We found out the hard way.
It was 2001, our first Thanksgiving stationed in Texas with the Air Force, away from our home in Pittsburgh. For the first time I found myself face-to-face with a raw, naked Thanksgiving turkey.
Six guests were coming for dinner. They were bringing some of the side dishes, but I was on my own with the big bird. Why hadn't I paid more attention in previous years when the women of the family were battling the birds?
Up at 6 a.m. on a holiday so the bird would have enough time to bake, I diced celery and onions and tore bread for stuffing (loosely packed -- I knew food safety dictated at least that much, if not baking the stuffing separately).
Bird stuffed, I basted it lightly with butter and put it inside a Reynolds roasting bag, then stuck the whole assembly in a foil roasting pan.
Five hours later, voila! a gorgeous, browned, succulent-smelling bird. One of the guests, carving, helped himself to a couple of tastes and proclaimed it perfect. Success! And on my first try.
Until the gravy.
The guests had assembled and were packed in the kitchen where I was finishing the meal. I looked at the stunning array of besmirched pots and pans and wondered what I was going to make gravy in.

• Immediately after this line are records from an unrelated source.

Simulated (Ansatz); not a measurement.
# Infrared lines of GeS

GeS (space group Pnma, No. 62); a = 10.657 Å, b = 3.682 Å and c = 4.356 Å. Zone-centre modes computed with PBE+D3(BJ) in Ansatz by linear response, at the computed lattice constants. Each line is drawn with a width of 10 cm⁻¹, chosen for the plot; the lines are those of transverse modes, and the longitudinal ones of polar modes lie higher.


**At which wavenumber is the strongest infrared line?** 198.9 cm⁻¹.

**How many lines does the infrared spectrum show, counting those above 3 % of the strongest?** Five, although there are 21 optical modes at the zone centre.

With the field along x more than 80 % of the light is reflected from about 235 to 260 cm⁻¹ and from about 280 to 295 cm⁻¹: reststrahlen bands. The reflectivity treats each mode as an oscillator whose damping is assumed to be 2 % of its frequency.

I remembered my mother making gravy on the stovetop in a glass pan before. (Later she explained she'd done it on several occasions but always kept the heat very low and took her chances.)
I grabbed a 9-by-13 Pyrex baking dish and started tossing in pan drippings, flour and water.
"You can use those on the stovetop?" one guest asked.
"Oh yes," I replied with the air of one who knows what she's doing.
Everything went fine for a while. The gravy bubbled along and started to thicken as I stirred. I walked away for a moment to arrange items on the serving table, then heard a sickening pop and a chorus of exclamations.
I stuck my head back in and found gobs of gluey gravy heaped in the stove burner and trickling down the front of the stove, with the shattered Pyrex pan in the middle of the mess.
Oops. All was not lost. We spooned most of the gravy into a heavy-duty cardboard box and threw the broken pan in with it, then took the whole disaster to the dumpster in the alley.
And there were still plenty of pan drippings to make a new batch of gravy. In a metal pan.